Helping build a safer Internet by measuring BGP RPKI Route Origin Validation

The Border Gateway Protocol (BGP) is the glue that keeps the entire Internet together. However, despite its vital function, BGP wasn't originally designed to protect against malicious actors or routing mishaps. It has since been updated to account for this shortcoming with the Resource Public Key Infrastructure (RPKI) framework, but can we declare it to be safe yet?

If the question needs asking, you might suspect we can't. There is a shortage of reliable data on how much of the Internet is protected from preventable routing problems. Today, we’re releasing a new method to measure exactly that: what percentage of Internet users are protected by their Internet Service Provider from these issues. We find that there is a long way to go before the Internet is protected from routing problems, though it varies dramatically by country.

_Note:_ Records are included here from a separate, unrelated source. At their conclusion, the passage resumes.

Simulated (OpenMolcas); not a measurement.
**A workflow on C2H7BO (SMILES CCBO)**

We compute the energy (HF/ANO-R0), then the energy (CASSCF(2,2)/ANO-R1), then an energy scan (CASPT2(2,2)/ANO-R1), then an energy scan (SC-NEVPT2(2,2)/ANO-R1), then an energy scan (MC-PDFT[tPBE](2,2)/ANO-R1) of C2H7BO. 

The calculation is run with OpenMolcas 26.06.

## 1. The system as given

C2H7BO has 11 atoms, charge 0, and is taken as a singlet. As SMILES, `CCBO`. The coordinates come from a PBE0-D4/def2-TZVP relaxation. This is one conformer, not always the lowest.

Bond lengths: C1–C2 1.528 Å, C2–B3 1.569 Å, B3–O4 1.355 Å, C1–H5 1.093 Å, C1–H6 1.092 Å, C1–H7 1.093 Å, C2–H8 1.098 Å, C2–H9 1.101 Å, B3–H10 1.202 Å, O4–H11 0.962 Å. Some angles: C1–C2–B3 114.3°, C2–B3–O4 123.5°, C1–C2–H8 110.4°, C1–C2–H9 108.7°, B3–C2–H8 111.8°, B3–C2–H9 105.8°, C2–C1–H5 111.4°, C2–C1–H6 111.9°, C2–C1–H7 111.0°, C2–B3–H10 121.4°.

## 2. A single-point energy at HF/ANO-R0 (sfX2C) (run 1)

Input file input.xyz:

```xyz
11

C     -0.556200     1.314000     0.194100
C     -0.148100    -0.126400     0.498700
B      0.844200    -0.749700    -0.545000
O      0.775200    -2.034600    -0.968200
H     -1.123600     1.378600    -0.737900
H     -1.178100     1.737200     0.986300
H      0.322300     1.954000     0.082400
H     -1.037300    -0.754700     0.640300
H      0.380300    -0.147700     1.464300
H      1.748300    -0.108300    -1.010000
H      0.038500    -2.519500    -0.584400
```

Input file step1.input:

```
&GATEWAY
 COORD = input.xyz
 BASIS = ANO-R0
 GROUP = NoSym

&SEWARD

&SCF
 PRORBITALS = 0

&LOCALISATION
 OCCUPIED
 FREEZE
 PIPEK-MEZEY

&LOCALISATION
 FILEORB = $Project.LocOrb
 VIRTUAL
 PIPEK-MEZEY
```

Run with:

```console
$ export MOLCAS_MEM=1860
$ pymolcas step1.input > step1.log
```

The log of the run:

Why RPKI is necessary to secure Internet routing

The Internet is a network of independently-managed networks, called Autonomous Systems (ASes). To achieve global reachability, ASes interconnect with each other and determine the feasible paths to a given destination IP address by exchanging routing information using BGP. BGP enables routers with only local network visibility to construct end-to-end paths based on the arbitrary preferences of each administrative entity that operates that equipment. Typically, Internet traffic between a user and a destination traverses multiple AS networks using paths constructed by BGP routers.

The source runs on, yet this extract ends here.